Investors held their nerve and continued to send money to emerging market funds last week, a week in which the US Federal Reserve made its interest rate decision.
Investors expected, correctly, that the Fed would leave rates on hold, meaning emerging markets funds and other rate-sensitive fund groups benefitted, said EPFR Global.
But the Fed's first meeting since July put “100 basis points worth of interest rate hikes during the next 15 months firmly back on the table”, said Cameron Brandt, EPFR’s research director.
In the run-up to the Fed's September meeting emerging market equity and bond funds both posted their fifth straight inflow, including high yield bond funds that took in money for the third time in the past four weeks.
China equity funds extended their longest inflow streak since the third quarter of 2014. Brazil equity funds hit a 17-week high.
Latin America equity funds recorded their biggest inflow since late May on the back of strong commitments to Brazil equity funds. Brandt said that investors were chasing a rally in Brazilian equities now in its 21st month as they anticipate additional structural reforms and lower interest rates.
In developed markets, commitments to global and Europe equity funds offset redemptions from Japan, US and Canada equity funds.
Flows to Europe equity funds rebounded ahead of an election in Germany that was expected to extend current chancellor Angela Merkel's term in office.
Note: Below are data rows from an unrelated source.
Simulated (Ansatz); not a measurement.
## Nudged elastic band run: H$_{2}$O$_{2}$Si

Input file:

Overall, EPFR-tracked equity funds posted collective inflows of $2.7 billion during the week ending September 20, the day of the Fed meeting. This was their 34th inflow in the 38 weeks year-to-date.
Globally, bond funds raised a net $5.6 billion and $25.5 billion flowed out of money market funds.
Commitments to emerging markets bond funds favoured those with hard currency mandates once again, Brandt said.
Hard currency attracted five times the amount of new money that investors committed to emerging market local currency funds.